Graphical representation of how to connect Red Pitayas E2 connetor to the Adafruit PiTFT 3.5”.

../../_images/TFT_connection-table.svg

Simplified graphical representation of Red Pitayas E2 connetor to the Adafruit PiTFT 3.5”. For pin locations please look at the top picture.

3.3.1.3.2.2. Assembled version hardware modifications

3.3.1.3.2.2.1. Explanation

The device is powered by a single +5V supply, and it generates 3.3V using an on board LDO. So 3.3V interfaces between Red Pitaya and the display have a different power source on each side. Since the two power sources do not wake up at the same time there is a race condition affecting touch controller SPI interface configuration during power-up reset. The LDO on the TFT board is faster then the switcher on Red Pitaya.
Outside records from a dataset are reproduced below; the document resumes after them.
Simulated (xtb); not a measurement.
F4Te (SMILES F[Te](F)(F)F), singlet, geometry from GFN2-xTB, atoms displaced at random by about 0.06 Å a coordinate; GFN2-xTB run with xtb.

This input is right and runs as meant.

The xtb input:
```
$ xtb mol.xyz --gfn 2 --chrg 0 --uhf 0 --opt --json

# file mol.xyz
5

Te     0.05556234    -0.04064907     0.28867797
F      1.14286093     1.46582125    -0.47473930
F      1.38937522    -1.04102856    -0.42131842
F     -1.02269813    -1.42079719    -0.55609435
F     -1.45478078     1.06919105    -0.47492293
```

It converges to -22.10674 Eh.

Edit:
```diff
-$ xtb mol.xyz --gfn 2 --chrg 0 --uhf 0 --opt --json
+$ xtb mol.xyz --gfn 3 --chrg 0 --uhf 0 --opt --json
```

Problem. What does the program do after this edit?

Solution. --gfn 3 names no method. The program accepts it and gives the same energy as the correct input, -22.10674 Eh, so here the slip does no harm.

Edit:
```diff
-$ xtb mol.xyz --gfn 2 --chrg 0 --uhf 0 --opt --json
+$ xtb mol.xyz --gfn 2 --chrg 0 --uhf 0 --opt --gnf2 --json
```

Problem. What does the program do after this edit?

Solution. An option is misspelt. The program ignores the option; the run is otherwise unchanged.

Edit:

The STMPE610 touch controller datasheet (section 5.2) describes how CPOL/CPHA SPI configuration options depend on the power up reset state of a pair configuration pins.

CPOL_N (I2C data/SPI CS pin) CPOL CPHA (I2C address/SPI MISO pin) Mode
1 0 0 0
1 0 1 1
0 1 0 2
0 1 1 3

On the original setup (before pinctrl device tree is applied) for the E2 connector the touch chip SPI CS signal is used as I2C_SCK. The SPI MISO pin is not affected by pinctrl changes.

There appears to be a race condition between:

  1. the configuration read event timed by the STMPE610 power coming directly from the +3.3V LDO (5V USB power connector)
  2. and waking up of the 3.3V power supply on Red Pitaya, which powers the pull up resistors on the I2C pins and FPGA pull-ups for the SPI MISO pin on the E2 connector

In most cases the LDO on the TFT board would wake before the switcher on Red Pitaya, so the CPOL_N would be detected as 0, which inverts the SPI clock polarity. As an unreliable fix, the spi-cpol attribute can be provided in the device tree.

Note

It is not yet confirmed the power supply race condition is responsible for touch not working in certain setups, more testing might be necessary.

The provided oscilloscope image shows a 3.3V power up sequence and its relation to SPI configuration signals. It is evident configuration signals are stable.

Channels:

  1. CPHA (the signal is low during power-up),
  2. CPOL_N (the signal is linked to 3.3V with a pull-up and rising simultaneously),
  3. 3.3V (it takes about 1.5ms to ramp up from 0V to 3.3V).
../../_images/POR_SPI_config.png
3.3.1.3.2.2.2. Modifications

To avoid the power supply race condition, the LDO on the Assembled TFT board can be disabled, and instead +3.3V from Red Pitaya is used. This makes the Assembled power supply similar to the Plus version.

The next modifications have to be done:

  1. Remove the +3.3V LDO, or at least rise the power output pin off the board.
  2. Connect pin 1 on the JP1 connector to a +3.3V power line.

The next image shows a TFT board with a rised LDO power output and pin 1 on the JP1 connector connected to an unmounted resistor pad.

../../_images/assembled_hw_mod.jpg

3.3.1.4. Debugging/Troubleshooting

3.3.1.4.1. pinctrl, GPIO and interrupts

To see current pinctrl settings try:

$ cat /sys/kernel/debug/pinctrl/pinctrl-maps

To see the status of GPIO signals try:

$ cat /sys/kernel/debug/gpio

To see the status of interrupts try:

$ cat /proc/interrupts

3.3.1.4.2. Touch

evtest can be used to see low level touch events (and keyboard/mouse):

sudo apt-get install -y evtest